Another member of the Iraqi leadership, Deputy Prime Minister Tariq Aziz, said he could not give the final position of the Iraqi government but repeated that the return of arms inspectors will not help.

"I will not give a final position -- yes or no -- to any of your questions," Aziz told reporters. "There is a leadership in Iraq. And when it decides and if I'm authorized I will speak."

Sabri said it is Iraq that is calling for the implementation of U.N. resolutions, echoing a key theme of Bush's speech.

"We are calling for the implementation of the Security Council's resolutions, if the resolutions are implemented, there is no problem with U.N. inspectors; we would like to admit these inspectors within the Security Council resolutions. If they are to come back, they have to come back within the U.N. agenda, not U.S agenda."

And he described accusations that Iraq has weapons of mass destruction "lies."

"These are lies, they have no evidence whatsoever that we have such weapons. Iraq has no such weapons. The U.S. failed to present one (piece of) evidence and UNSCOM, the last defunct U.N. Special Commission, could not prove anything to the truth of those accusations."

'Lost legitimacy'

In his address to the United Nations on Thursday, Bush said: "The purposes of the United States should not be doubted. The Security Council resolutions will be enforced. The just demands of peace and security will be met -- or action will be unavoidable, and a regime that has lost its legitimacy will also lose its power."

Scott Ritter, former chief of the U.N. weapons inspection team, provided the most vocal opposition to the administration's words, while defending himself against charges that he is off-base.

"I'm not saying Iraq doesn't pose a threat," Ritter said on CNN's "American Morning." "I'm saying it has not been demonstrated to pose a threat worthy of war at this time. Bush needs to make the case."

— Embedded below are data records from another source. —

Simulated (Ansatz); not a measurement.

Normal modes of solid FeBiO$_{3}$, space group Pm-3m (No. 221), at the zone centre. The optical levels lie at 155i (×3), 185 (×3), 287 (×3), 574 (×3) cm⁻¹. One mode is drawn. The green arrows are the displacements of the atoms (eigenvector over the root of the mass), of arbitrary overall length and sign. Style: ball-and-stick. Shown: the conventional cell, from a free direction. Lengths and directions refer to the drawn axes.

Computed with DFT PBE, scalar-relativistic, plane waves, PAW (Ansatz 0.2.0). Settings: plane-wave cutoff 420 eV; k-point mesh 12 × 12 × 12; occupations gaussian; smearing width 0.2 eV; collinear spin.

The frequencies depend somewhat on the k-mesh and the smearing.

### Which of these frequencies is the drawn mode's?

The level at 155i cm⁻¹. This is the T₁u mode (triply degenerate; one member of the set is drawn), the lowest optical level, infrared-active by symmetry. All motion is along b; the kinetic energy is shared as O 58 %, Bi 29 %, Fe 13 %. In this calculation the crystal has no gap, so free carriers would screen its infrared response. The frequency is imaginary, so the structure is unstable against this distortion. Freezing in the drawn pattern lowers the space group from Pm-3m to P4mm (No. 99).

Ritter is a strong advocate for the return of weapons inspectors, saying they are the only real way to determine the status of Iraqi weapons programs.

"I've never once said I know what is happening in Iraq today," said the one-time U.S. Marine intelligence officer. "What I'm saying is no one knows what is happening in Iraq today and we can't go to war based upon ignorance. Get the inspectors back in."

Sen. Joseph Biden, chairman of the Senate Foreign Relations Committee, told CNN on Friday that the president challenged "the United Nations to be more than a paper tiger" in his speech Thursday.

"It was to say to the United Nations, 'By your standards ... you have not done your job relative to Saddam Hussein,'" said Biden, D-Delaware.

The senator said officials were privy to "more intelligence information" that he said was "more appropriate at a closed setting than a public setting." Biden also said he expected Bush would "get whatever authority he seeks" once he makes public more detail of his plan.

Powell said while the United States is trying to work with the United Nations, U.S. policy remains that the government of Saddam Hussein should be replaced.

"At the same time, the United States is not walking away from its objective that regime change is the best way to solve this problem," Powell said.

Sen. Rick Santorum, a member of the Senate Armed Services Committee, said he believes "some support within the international community" is building for action against Iraq.

"That is a positive sign," the Pennsylvania Republican said.